Use of Tasers by University Security Guards

Last year I posted over on the Shoup blog about an incident in which UCLA security guards tasered a student 5 times in the Library. The accompanying video seems to show a situation in which, in my opinion, security guards indulge themselves in an entirely unnecessary power trip. You can read more of my response in the link above

Yesterday at a debate with Senator Kerry, security guards at the University of Florida used a taser on a student who went over his alloted question time:

I showed this to a friend and his response was that the student seems to be deliberately escalating the situation. Personally, I find the situation disturbing because of how quickly the security guards escalate the situation in the first place, by grabbing him. What do all of you think?

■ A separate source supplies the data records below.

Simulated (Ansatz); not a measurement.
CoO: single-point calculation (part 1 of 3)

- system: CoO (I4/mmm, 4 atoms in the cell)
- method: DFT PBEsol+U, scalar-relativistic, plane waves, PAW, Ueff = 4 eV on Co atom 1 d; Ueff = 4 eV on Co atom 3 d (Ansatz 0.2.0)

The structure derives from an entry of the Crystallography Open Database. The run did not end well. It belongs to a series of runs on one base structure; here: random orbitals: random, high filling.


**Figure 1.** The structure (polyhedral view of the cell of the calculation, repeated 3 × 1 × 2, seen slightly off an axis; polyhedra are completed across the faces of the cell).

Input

Aside from the questions of free speech this video raises is the question of the situations in which security guards or police officers choose to use tasers. After the incident at UCLA, the university commissioned an independent investigation, which said:

We find that one UCLAPD officer violated UCLA use of force policies in the incident. We further conclude that UCLAPD’s current policies are, in any event, unduly permissive, giving the police unnecessary latitude, and are inconsistent with the policies of other universities and leading police departments across the country, including other University of California campuses, the LAPD, and the Los Angeles County Sheriff’s Department (LASD). The UCLAPD policy stands alone in its legitimization of the Taser as a pain compliance device against passive resisters.

The last sentence is a key one for those who commit acts of passive resistance to police officers. What pain compliance techniques are likely to be used in these situations? In the St. Patrick’s day incident I wrote about last spring police officers threatened people with a taser but ended up using physical grappling instead to “subdue” members of the parade.

Farhad Manjoo at Salon.com said:

Don’t university cops have YouTube, too? These people work in the most visible environments in the world, where every witness has both a cellphone cam and a broadband connection and knows how to use them. You’d suppose that after just one of these well-publicized incidents, every campus P.D. in the nation would decide that whatever advantage there might be in using the Taser, the inevitable fallout is too much.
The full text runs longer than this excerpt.